A review of Irreconcilable Founders: Spencer Roane, John Marshall, and the Nature of America’s Constitutional Republic (LSU Press, 2021) by David Johnson
Of all the leading Jeffersonians of the early Republic—Jefferson, Madison, John Randolph of Roanoke, and John Taylor of Caroline—Spencer Roane is arguably the most obscure. This obscurity is lamentable because while Jefferson and Madison built and led their party, and Randolph defended it with colorful and memorable bromides on the floors of Congress, and Taylor preached it to the masses by publishing treatises, Roane served as the Jeffersonian’s judge. A member of the Virginia Court of Appeals from 1795 to his death in 1822, Roane’s ardent defense of state sovereignty and Jeffersonian republicanism rub against the traditional story of early nineteenth-century American constitutional and jurisprudential history. That story fêtes the “Great” and “Heroic” Chief Justice John Marshall as the progenitor of modern American constitutionalism, riding his quadriga of constitutional nationalism in triumph while vanquishing his foes into “a deep and dark historical twilight.” Roane’s defense of Jeffersonian principles, so the story continues, represented one of the last significant gasps of strict construction and state sovereignty before becoming the crude and moldy relic of Southern opposition.

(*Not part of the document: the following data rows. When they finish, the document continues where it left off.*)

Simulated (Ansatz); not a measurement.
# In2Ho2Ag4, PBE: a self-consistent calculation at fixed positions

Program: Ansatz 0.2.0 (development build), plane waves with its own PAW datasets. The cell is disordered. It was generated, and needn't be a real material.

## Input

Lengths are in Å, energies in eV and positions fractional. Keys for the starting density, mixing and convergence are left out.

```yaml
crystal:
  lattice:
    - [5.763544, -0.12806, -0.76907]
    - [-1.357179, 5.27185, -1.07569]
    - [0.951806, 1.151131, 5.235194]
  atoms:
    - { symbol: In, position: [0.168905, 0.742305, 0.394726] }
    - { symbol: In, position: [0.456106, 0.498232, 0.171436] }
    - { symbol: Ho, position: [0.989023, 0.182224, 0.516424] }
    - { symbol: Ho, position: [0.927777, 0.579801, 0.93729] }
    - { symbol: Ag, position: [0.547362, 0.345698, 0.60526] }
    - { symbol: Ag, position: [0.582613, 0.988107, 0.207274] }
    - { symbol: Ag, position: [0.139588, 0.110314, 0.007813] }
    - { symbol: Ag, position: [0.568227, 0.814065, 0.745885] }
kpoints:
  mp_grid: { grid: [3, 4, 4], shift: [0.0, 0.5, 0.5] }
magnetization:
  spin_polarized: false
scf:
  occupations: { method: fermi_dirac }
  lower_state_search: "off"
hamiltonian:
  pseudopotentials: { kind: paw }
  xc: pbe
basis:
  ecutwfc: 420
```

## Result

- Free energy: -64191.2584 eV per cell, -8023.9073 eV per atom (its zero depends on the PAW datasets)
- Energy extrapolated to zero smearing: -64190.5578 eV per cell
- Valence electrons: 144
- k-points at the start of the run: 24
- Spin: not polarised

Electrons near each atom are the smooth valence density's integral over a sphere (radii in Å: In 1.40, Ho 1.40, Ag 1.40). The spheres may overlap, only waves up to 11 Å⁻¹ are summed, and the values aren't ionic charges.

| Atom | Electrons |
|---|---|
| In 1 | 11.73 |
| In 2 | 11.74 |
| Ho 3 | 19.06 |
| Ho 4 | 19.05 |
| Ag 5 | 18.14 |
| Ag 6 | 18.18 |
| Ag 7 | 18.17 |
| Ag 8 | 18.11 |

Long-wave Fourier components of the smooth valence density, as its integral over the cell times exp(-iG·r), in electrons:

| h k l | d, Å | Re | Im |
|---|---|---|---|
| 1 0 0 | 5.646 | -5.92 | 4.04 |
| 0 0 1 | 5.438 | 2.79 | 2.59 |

David Johnson’s excellent Irreconcilable Founders: Spencer Roane, John Marshall, and the Nature of America’s Constitutional Republic, offers a corrective to that account. In the first book-length treatment of Roane ever published, Johnson, a judge of the circuit court of Chesterfield County, Virginia, recovers a deeply learned but temperamentally thinned-skinned jurist who shared the Jeffersonian belief in “swearing eternal hostility to all forms of tyranny and acted accordingly.” Johnson’s detailed account of Roane’s constitutional thought and political and judicial career offers a compelling case that the Virginia judge deserves to be placed at the center of Jeffersonian republicanism. In defending Jeffersonianism, Roane lacked the idiosyncrasies of Randolph, proved more politically able than Taylor, and was every bit the intellectual equal of Jefferson and Madison.
The Jeffersonian Jurist
The Roane that leaps from the pages of Johnson’s book was a devout Virginian republican who dedicated his political and judicial career to preserving the birthright of the Revolution: the sovereignty of the people of the several states and the republican liberty that came with self-government. Roane exhibited an acute sensitivity, even quick-temperedness, to potential threats to those principles and defended them from all challengers, whether friend or foe. As early as 1783, as a recently elected member of the Virginian House of Delegates, Roane vigorously supported disestablishment and the right of Virginians to religious conscience, directly challenging his future father-in-law (and hero), Patrick Henry. In 1788, Roane joined Henry in opposition to the Constitution, believing the document was insufficiently protected state sovereignty. Roane’s primary contribution to the ratification struggle came with his “Plain Dealer” essay, a scathing attack on Edmund Randolph’s switch from being a non-signer of the Constitution to an open advocate of ratification.
Starting in 1789, Roane spent the rest of his career as a judge on various Virginian courts. In 1795, he joined the Virginia Court of Appeals, the highest court in the Commonwealth. Trained in the law by the famous lawyer and legal educator George Wythe, Roane never considered the judiciary a quasi-legislature or an instrument for social change. For Roane, the letter of the law “always tempered” the spirit of the law. At the same time, Roane emerged as an ardent advocate of judicial independence. In the 1793 case of Kemper v. Hawkins, in which the Virginia legislature combined several of the Commonwealth’s courts into one, Judge Roane invoked judicial review to declare the act a violation of the Commonwealth’s constitutional protection of the separation of powers.